Furthermore, the equipment and components used in this process are completely conventional, with characteristics and performance which are well known, and involve no greater investment in their procurement than that made for other recognized processes with the same power; quite the contrary in the majority of applications. The effect of lower costs is favorably increased if the saturation pressures defined are very close to atmospheric pressure.

A sufficiently thorough description of the nature of this invention having been provided, it must be expressly emphasized that any modification of details which might be introduced will be considered as included within the process as long as its characteristics are not altered.

Claims

1. A process for mechanical power generation comprising:

(a) selecting a working fluid mixture comprising a plurality of fluids having different boiling points wherein

(1) at a maximum working temperature and pressure, the mixture of vapors of such fluids is saturated with respect to the component having the highest boiling point, and

(2) the fluid having the lowest boiling point saturates at a minimum working temperature, for a minimum working pressure;

(b) performing one expansion in an expansion device of the mixture of fluid vapors initially saturated with respect to the component having the highest boiling point, from the maximum working pressure to the minimum working pressure;

(c) performing a stage of heat recovery, with heat exchange between (1) the mixture of fluids exhausted by said expansion device, which yields heat and undergoes condensation of at least some of its components, and (2) a fluid mixture coming from a final condenser and compressed to the maximum working pressure, which absorbs heat and undergoes vaporization of at least some of its components;

(d) performing total condensation in said condenser of the mixture that comes out of the hot side of the heat recovery stage, at the minimum working temperature; and

(e) contributing heat to the fluid mixture, once the latter has come out of the cold side of the heat recovery stage, until all the remaining liquid fraction in the fluid mixture that corresponds to the component having the highest boiling point is vaporized.

2. A process in accordance with claim 1 in which the working fluid includes a first component having a low volatility and a high boiling point approximately corresponding with the temperature of a heat source for providing heat to the process, and having a saturation pressure corresponding approximately with atmospheric pressure at a maximum process temperature, and a second component having a high volatility and a saturation pressure corresponding approximately with atmosheric pressure at a minimum process temperature.

3. A process in accordance with claim 1 in which the working fluid includes a plurality of fluids having different vapor pressures at a given temperature wherein a working fluid component having the lowest volatility at the thermal level of a heat source has a first saturation pressure, and a second component having the highest volatility has a second saturation pressure at the thermal level of a heat sink, said first saturation pressure being substantially the same as said second saturation pressure.

4. A process in accordance with claim 3 wherein said first saturation pressure is greater than said second saturation pressure.

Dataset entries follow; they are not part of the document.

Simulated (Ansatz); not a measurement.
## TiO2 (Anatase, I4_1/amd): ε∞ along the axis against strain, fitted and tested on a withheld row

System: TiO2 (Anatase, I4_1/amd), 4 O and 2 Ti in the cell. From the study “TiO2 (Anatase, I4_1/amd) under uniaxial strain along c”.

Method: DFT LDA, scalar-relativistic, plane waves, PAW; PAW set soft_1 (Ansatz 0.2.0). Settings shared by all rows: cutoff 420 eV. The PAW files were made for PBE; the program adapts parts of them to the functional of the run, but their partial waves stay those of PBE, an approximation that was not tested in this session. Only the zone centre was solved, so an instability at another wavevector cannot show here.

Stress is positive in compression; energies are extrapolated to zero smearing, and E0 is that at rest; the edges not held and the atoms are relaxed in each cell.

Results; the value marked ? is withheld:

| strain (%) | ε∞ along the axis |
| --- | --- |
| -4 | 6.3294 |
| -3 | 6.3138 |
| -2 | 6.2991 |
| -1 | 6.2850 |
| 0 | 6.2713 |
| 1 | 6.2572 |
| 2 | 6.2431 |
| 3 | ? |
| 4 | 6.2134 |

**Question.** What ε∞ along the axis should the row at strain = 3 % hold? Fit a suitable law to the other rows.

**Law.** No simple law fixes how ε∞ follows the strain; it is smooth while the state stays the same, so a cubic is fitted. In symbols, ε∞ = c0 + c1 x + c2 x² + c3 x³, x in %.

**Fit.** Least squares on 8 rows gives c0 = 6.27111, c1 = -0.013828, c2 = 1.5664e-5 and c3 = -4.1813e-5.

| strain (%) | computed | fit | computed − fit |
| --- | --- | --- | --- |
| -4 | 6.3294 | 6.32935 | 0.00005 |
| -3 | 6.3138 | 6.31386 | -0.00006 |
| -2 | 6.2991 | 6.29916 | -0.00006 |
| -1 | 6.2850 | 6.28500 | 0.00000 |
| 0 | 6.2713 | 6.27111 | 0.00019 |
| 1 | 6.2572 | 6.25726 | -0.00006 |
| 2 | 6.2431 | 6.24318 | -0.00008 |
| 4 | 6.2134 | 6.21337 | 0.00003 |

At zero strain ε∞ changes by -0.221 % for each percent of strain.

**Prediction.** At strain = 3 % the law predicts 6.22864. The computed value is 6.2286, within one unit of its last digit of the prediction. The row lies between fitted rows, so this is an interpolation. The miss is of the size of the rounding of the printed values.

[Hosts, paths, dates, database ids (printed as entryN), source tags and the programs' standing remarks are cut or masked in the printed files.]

5. A process in accordance with claim 4 wherein said saturation pressures are substantially atmospheric pressure.

6. A process in accordance with claim 5 wherein said first component is a eutectic mixture of 26.5% diphenyl and 73.5% diphenyl oxide and said second component is water.

7. A process as in claim 1, wherein step (b) includes performing a plurality of expansions in turbines, said mixture of fluid vapors passing through a series of intermediate pressures between each successive pair of such turbines; and

step (c) includes performing a stage of heat recovery from the mixture of fluids exhausted by each such turbine, the pressure in the cold side of each stage of heat recovery being immediately superior to that of the mixture in the hot side of that stage.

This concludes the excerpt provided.